Sparkling wine and champagne sales are set to bubble up to £2bn by the end of the holiday season

 
Courtney Goldsmith
Follow Courtney
New York Mag + Veuve Clicquot Polo Classic Viewing Party
The sparkling wine sector is showing no sign of slowing down in the run-up to 2017 (Source: Getty)

Britain's sparkling wine and champagne sales will continue to fizz over the holiday season to break £2bn by the new year.

Twenty million more bottles of sparkling wine were sold in 2016 in the UK compared to the previous year, the Wine and Spirit Trade Association (WSTA) said in its year-end market report.

With 114m litres, or 152 bottles, sold from the beginning of 2016 to part-way through November, more than £1.9bn in sales has already been recorded.

Off-trade sales of sparkling wine grew more than 25 per cent this year in the 12-week period to 5 November, whereas champagne had sales growth of more than seven per cent in the same period.

Read more: Here's how the UK's prosecco and champagne markets fared this year

English wine production is set to double to 10m bottles per year by 2020, WSTA's report said.

English wine only makes up one per cent of the sparkling market – which includes prosecco, cava and others – but by 2022, six British vineyards plan to produce more than one million bottles per year alone.

Read more: Britain is set to become a top wine producing region by the year 2100

The taxman took a hefty sum of £714m of the sparkling wine market from VAT and duty. The UK's alcohol industry is the most-taxed in Europe, and its wine duty is the second highest. UK wine drinkers are paying 67 per cent of all wine duties collected by EU member states.

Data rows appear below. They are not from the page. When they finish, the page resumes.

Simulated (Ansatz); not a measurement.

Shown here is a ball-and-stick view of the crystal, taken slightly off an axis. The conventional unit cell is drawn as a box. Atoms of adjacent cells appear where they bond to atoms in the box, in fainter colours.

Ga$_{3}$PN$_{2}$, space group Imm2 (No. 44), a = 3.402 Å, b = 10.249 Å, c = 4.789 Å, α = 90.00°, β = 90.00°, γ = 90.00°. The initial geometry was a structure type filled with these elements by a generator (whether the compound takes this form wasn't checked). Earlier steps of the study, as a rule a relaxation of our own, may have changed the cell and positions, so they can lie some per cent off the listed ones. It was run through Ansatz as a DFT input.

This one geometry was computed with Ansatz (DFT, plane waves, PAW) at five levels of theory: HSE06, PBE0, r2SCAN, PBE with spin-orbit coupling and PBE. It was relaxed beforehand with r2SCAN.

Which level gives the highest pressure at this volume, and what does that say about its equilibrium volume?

Wine duty in Britain equals £2.67 on a bottle of sparkling wine, whereas in France consumers pay a 5p duty on a bottle of sparkling wine and in Italy there is no duty.

Miles Beale, chief executive of the WSTA said:

There is no sign of the bubble bursting when it comes to the British drinkers’ love for fine fizz. Wine is now the nation’s most popular alcoholic drink and continues to play an extremely vital role in our pubs, including as part of the broader British food and drink revolution.